By Allison Campbell-Jensen
Lisa Vecoli has a pronoun issue. In talking about the Tretter Collection in Gay, Lesbian, Bisexual and Transgender Studies at the U of M, sometimes she says “We,” and other times, she switches to “They.”
Both are correct, in a sense, because Vecoli, who grew up in the University’s Immigration History Research Center where her father worked for 37 years, has served twice as the Tretter Collection Curator. She also named the Tretter in her will.
Yet, the Tretter represents her third career. “I ended up at the archive by accident, and it was magical. I had no training.” An unexpected benefit, says the one-time community organizer? “I didn’t have any bad habits to unlearn.”
Reflections
“You’re hungry to get some context for your lifestyle, your history. … The Tretter is the one place that gives them a sense of belonging and continuity.”
—Lisa Vecoli, on the experience of student employees at the Tretter.
In early autumn, the abundant foliage along the Mississippi River glows red and yellow and purple, mirroring the Pride flag hanging beside Vecoli’s front door. Her den is lined with books — she owns more than a thousand pulp paperbacks featuring women loving women, most from the 1950s. They typically end with a woman marrying a man, she notes, yet in their day, these books showing women holding hands on their covers were sold in drugstores and variety stores all over the country. She also owns thousands of contemporary lesbian novels — written by and for lesbians, usually with happy endings.
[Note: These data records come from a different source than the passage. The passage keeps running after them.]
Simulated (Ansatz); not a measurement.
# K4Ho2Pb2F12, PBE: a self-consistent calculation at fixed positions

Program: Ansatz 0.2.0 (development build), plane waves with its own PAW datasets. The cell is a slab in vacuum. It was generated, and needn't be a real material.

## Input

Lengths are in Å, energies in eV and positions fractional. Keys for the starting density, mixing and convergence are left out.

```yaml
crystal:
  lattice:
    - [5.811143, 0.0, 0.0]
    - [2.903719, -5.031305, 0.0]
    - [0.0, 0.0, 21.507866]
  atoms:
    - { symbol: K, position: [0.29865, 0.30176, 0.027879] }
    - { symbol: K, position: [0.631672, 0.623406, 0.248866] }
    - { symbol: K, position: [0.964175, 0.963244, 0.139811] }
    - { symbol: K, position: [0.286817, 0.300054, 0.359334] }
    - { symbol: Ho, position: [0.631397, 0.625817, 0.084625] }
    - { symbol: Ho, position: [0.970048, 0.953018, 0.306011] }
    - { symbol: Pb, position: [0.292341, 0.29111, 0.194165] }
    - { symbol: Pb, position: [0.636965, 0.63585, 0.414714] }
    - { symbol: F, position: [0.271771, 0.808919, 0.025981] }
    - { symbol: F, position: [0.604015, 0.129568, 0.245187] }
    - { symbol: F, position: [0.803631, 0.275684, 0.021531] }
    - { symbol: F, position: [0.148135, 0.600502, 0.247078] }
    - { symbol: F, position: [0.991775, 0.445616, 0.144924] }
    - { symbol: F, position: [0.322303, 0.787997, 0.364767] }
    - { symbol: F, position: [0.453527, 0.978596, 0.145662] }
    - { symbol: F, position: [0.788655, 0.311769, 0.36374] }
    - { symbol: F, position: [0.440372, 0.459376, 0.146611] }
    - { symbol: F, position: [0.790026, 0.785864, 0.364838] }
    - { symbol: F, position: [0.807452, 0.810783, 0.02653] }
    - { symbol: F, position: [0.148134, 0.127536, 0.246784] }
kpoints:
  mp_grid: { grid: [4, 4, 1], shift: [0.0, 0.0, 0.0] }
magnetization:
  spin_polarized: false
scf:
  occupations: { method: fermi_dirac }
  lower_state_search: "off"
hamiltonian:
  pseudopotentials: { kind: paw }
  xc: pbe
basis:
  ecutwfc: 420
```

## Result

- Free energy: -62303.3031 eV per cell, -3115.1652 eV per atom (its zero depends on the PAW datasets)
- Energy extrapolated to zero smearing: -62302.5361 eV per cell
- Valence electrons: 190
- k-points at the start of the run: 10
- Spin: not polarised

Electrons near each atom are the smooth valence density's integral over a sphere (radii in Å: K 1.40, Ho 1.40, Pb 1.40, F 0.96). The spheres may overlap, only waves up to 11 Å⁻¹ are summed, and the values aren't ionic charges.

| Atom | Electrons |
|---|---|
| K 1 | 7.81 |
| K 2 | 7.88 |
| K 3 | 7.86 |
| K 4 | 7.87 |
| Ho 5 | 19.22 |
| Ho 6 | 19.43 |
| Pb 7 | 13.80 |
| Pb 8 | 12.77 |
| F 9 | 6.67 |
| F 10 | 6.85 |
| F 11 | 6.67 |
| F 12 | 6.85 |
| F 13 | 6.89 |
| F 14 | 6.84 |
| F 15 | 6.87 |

Vecoli says she was in the right place at the right time when she took the Tretter job the first time in 2012. Although she has no degree in history or library science and no formal training in being an archivist or curator, she brought her passion as an lesbian activist and her understanding of the need to better organize all the amazing materials that Jean-Nickolaus Tretter had collected over the years.
Perhaps the highlight of Vecoli’s two stints at Tretter was her leadership in creating, developing, and managing the Tretter Transgender Oral History Project. Starting in 2015, the project focused on documenting the experiences of transgender and gender-queer people in the Upper Midwest. Vecoli hired Andrea Jenkins, who conducted nearly 200 interviews covering identity, family, love, and experiences. These oral histories are posted online.
In November 2017, Jenkins became the first openly transgender African-American woman elected to public office when she won the Eighth Ward seat on the Minneapolis City Council.
Focusing on students
Even before she worked at Tretter, Vecoli and her wife, Marjean Hoeft, put the archive in their will.
“There are many good causes, but this one was the perfect combination of passion and impact,” says Vecoli. “I knew the amount of money we have to give could make a real tangible difference in an organization the size of the Tretter Collection.”
Students will benefit from her bequest, Vecoli says, and “my donation will really have an impact.” She figures the money will hire a few student employees — and their experiences at Tretter could change their lives.
“You’re hungry to get some context for your lifestyle, your history,” Vecoli says of the student employees who would work for Tretter and then never want to leave. One recent student employee, for example, came back to the collection for a summer as a volunteer.
“The Tretter is the one place that gives them a sense of belonging and continuity,” she adds.
Transformational impact
It is that “transformational impact” that the Tretter has on students that Vecoli, after she is gone, wants to support. The Tretter transformed her life, after all.
When, as a board member, she was involved in the Tretter’s acquisition of the Michael McConnell Papers, the archival collection of Michael McConnell and Jack Baker — who in 1970 became the first couple in the United States to apply for a same-sex marriage license — Kris Kiesling, Director of the U’s Archives and Special Collections, said to Vecoli: “You should stay.”
After thinking about it for a weekend, she decided to take the position and began to tackle a rather daunting task of organizing mountains of materials.